Centralized DB support?

From @pocketmax on Tue Sep 29 2015 03:59:57 GMT+0000 (UTC)

If I have an app thats deployed in IPFS with a central DB via a REST api…does IPFS mess with the REST communication of my app?

Also, does IPFS have a solution to centralize large databases? Maybe split records across multiple nodes or is that outside the scope of IPFS?


Copied from original issue: https://github.com/ipfs/faq/issues/51

From @jbenet on Tue Sep 29 2015 06:52:23 GMT+0000 (UTC)

What do you mean by “a central DB via a REST api”? can you be much more specific?

Also, does IPFS have a solution to centralize large databases? Maybe split records across multiple nodes or is that outside the scope of IPFS?

out of scope of ipfs-core, but certainly in scope of protocols on top of IPFS that we’re designing.

imagine ipfs-cluster + an IPFS-KV or IPFS-SQL implementation.

From @pocketmax on Tue Sep 29 2015 08:13:08 GMT+0000 (UTC)

when I say “a central DB via a REST api”. I mean something like a mysql db behind a PHP/APACHE web server. The public side of the server exposes a REST api via port 80 while the internal side connects to a mysql db. So in order for my app to make changes to my DB, it would make rest calls to this php/apache server. I was just curious if IPFS would mess with that traffic in any way. But I’m guessing it wouldn’t since I would use the IP of that web server in my app.
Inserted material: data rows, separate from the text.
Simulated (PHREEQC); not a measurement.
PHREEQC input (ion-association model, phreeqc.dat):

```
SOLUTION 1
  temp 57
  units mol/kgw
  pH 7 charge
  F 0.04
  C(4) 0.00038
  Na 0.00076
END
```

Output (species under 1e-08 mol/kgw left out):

From @jbenet on Tue Sep 29 2015 08:15:27 GMT+0000 (UTC)

correct

From @jbshirk on Thu Oct 29 2015 18:35:17 GMT+0000 (UTC)

@pocketmax

Does IPFS have a solution to centralize large databases? Maybe split records across multiple nodes or is that outside the scope of IPFS?

I’m no expert but years ago I dabbled with a particular column-oriented database called KDB (now: KDB+) which was, and still is, way ahead of its time. In 2000 the concept was relatively unknown to traditional RDBMS people, but not so today.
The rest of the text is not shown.